From an environmental economics perspective the externalities of river diversion are all too clear. Those downstream of a river are at the mercy of those upstream.
When the upstream country is China and the downstream country is India it is not hard to see tensions in the region rising.
There are a number of telling quotes:
Chinese Prime Minister Wen Jiabao has said that water scarcity threatened the very "survival of the Chinese nation".
Increasing consumption of water, rapid industrialization and pollution have rendered the waters of many of China's rivers unusable.
So what is the story. Read on:
India quakes over China's water plan [Asia Timess]
BANGALORE - Even as India and China are yet to resolve their decades-old territorial dispute, another conflict is looming. China's diversion of the waters of a river originating in Tibet to its water-scarce areas could leave India's northeast parched. This is expected to trigger new tensions in the already difficult relations between the two Asian giants.
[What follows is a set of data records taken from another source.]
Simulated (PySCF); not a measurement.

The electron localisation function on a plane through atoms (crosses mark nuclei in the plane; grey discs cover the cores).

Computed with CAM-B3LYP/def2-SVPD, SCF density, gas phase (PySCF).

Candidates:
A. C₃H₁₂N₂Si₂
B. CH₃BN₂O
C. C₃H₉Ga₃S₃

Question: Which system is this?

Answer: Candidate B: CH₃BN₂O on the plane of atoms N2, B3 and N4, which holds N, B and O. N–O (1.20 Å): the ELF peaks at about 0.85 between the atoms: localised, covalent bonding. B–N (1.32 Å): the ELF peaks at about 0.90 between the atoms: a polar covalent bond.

Prime Minister Manmohan Singh is reported during his recent Beijing visit to have raised the issue of international rivers flowing out of Tibet. Chinese Prime Minister Wen Jiabao has said that water scarcity threatened the very "survival of the Chinese nation".
The river in question is the Brahmaputra, which begins in southwestern Tibet where it is known as the Yalong Tsangpo River. It flows eastwards through southern Tibet for a distance of about 1,600 kilometers and at its easternmost point makes a spectacular U-turn, known as the Shuomatan Point, or the “Great Bend”. This is just before the river enters India, where it is joined by two other major rivers; from this point of confluence it is known as the Brahmaputra. It then snakes into Bangladesh, where it is joined by the Ganges River to create the world's largest delta before emptying into the Bay of Bengal.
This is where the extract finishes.